“Breaking Bad: Box Cutter (#4.1)” (2011)
Jesse Pinkman: At least we all understand each other now.
Walter White: What do you mean?
Jesse Pinkman: I mean, him and us, we get it.
[Makes cutting motion on his neck]
Jesse Pinkman: We’re all on the same page.
Walter White: And what page is that?
Jesse Pinkman: The one that says if I can’t kill you, you’ll sure as shit wish you were dead.
We all know about teacher burnout—all the ways in which this profession can slowly squeeze the life out of you. I never thought that’d be me, but I had gone from being someone filled with excitement, tenacity and purpose to wishing the teacher in me were dead.
From September to December, I found myself constantly coming up against the same problem I always faced, only much more intensely—to let go of my ESL training and principles, and teach in ways I believed to be unfair—but the familiar rush of indignation and resistance was not there this time. Those months found me just trying to keep up. I was exhausted and intellectually stagnant.
So, I started to feel like maybe, actually, the problem was me; I must be inadequate as a classroom teacher, unable to teach in this way, unable to get all of my students to pass the state tests. Like most teachers I know, I had been living a double life, doing what I thought was right “when the door is closed” and yet allowing the same frustrating expectations to stand for me, my students, and all other teachers (think: “I am not going to teach to the test,” but still worrying how your kids will do and eventually giving into the pressure. Or think: “my students moved 18 levels in reading” but still have to give a fail grade on report cards because the system only has one definition of success which locks out ELLs).
To live that double life, you often have to break some big “rules” you feel are damaging to your students.
My students were ELLs in a curriculum that wasn’t just designed for native speakers, it was designed in ways that undermined their needs and strengths. There was no way I would meet their cognitive and intellectual or academic needs by remaining within the confines of the Teachers College Readers and Writers curriculum. You might think that’d be obvious, but I had friends at other schools who were denied tenure because they were being held accountable for teaching in ways that could not benefit their students. So, it meant breaking rules. It meant doing my best to meet expectations and still meet my students’ needs. But that only took me so far until those outside pressures became just too great. I just couldn’t keep up with the dichotomy anymore.

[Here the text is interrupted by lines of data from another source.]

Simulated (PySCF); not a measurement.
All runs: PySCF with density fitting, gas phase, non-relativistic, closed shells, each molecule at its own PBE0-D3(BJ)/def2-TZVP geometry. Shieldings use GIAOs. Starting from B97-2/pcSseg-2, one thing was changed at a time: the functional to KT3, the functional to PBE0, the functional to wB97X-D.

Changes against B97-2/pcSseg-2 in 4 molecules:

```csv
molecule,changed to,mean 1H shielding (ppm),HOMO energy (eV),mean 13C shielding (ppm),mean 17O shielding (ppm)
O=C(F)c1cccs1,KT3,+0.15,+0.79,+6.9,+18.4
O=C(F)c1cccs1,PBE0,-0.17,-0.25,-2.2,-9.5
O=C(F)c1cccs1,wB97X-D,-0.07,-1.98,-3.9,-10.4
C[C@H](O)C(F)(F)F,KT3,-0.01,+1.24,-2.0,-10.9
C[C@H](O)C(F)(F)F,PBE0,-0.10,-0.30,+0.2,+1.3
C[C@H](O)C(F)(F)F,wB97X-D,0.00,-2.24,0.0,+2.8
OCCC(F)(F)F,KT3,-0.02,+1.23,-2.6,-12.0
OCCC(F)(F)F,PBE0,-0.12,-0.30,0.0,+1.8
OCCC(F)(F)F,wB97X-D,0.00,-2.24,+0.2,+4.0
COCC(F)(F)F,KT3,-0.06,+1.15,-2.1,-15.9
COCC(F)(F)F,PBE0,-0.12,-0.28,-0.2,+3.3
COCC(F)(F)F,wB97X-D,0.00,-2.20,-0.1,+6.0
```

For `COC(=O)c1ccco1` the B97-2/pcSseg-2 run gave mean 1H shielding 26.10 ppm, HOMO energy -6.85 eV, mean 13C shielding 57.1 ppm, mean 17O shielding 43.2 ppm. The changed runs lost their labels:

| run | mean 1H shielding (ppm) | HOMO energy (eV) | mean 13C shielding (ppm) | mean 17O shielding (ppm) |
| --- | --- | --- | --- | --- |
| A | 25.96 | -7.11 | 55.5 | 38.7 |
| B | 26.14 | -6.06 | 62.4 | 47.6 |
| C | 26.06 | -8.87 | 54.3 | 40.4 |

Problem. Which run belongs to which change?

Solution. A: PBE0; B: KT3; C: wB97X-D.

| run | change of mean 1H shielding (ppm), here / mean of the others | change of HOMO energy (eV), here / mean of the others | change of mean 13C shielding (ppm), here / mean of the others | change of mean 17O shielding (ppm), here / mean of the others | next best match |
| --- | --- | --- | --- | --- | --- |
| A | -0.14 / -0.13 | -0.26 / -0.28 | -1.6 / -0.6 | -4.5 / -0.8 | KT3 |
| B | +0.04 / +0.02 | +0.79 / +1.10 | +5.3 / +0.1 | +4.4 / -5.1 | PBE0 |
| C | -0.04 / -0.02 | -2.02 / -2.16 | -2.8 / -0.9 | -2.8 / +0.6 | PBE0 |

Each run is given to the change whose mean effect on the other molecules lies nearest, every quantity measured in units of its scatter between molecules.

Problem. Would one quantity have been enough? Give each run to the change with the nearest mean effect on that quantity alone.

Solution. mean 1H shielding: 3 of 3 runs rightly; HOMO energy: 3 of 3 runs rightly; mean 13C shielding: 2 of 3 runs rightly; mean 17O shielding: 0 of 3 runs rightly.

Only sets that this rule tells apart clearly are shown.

Then, around December, I started to realize I was not alone in how I was feeling and, in fact, teachers I greatly admire in different schools around the city (and country) were feeling this exact same overwhelming self-doubt and undermining of their efforts and talents. Some call it lack of appreciation, or lack of experience from their administrators, while others call it systemic injustice.
So I started to refocus the question I saw in front of me: if it isn’t just me, is it the whole profession? If my dream of teaching differently was just a dream, then what?
I felt I had three choices: to leave the profession entirely; to accept it and continue wishing I was “dead”; or find a way to change the situation. I started with the latter—which I knew meant major upheavals and transformation of everything I was doing, but how? So, first, I contacted a friend who had inspired me to be a teacher to see if maybe, just maybe, public school education as a whole was not lost.
My friend told me about this and genre practice, and I devoured the book, Unison Reading by Cynthia McCallister. This book helped me to see the true source of my outrage; NOT me and NOT my administration, but the philosophies and approach embedded within curriculums like the Teachers College Readers and Writers Project itself. I could have continued running myself into the ground trying to adapt this to meet the needs of my students or find a curriculum that actually had a better chance of benefitting them.
Then I had the opportunity to meet and see other teachers and principals who were educating students in this new way, and I knew I had found a way to save the teacher in me. My outrage quickly returned (and clearly resonated with others).
Unfortunately, I had to change schools to be able to teach in this new way, but I’m excited. Now, the questions that guide my teaching have shifted from, “how am I going to adapt every part of this curriculum so I can support the needs and strengths of my students?” to, “how will my students’ interests, needs, strengths, and intentions shape the curriculum and build their independence?”. Now I’m thinking, “How can an ELL, beginner or advanced, develop intentions in grappling with big concepts without my constant scaffolding? What needs to be in place so my students can do academic work and learn to confront and identify their own confusions and needs without waiting for someone to tell them how, or always waiting for me to teach them? How will their purpose drive their writing, or their understandings drive their math work, rather than what genre or math concept I have pre-selected?”
The former is driven by a pre-fab curriculum designed by people who don’t know my students, the latter by my students and state standards.
This new approach may not have an answer for everything, but it isn’t a “don’t think, just do” approach, either. To teach this way, you really have to grapple with the underlying philosophies, reading and discussing what this could look like in the classroom, while emphasizing that mistakes will happen, it will be messy and that’s ok because we will learn as we do this. This means that while there may be teachers who don’t totally agree with the approach, or who are apprehensive, also aren’t just “on the same page”, out of fear.
It is overwhelming to plan like this and I am constantly confronting knotty problems that aren’t easy to solve. And, yet, I am happy to say I no longer feel like [makes cutting motion on my neck].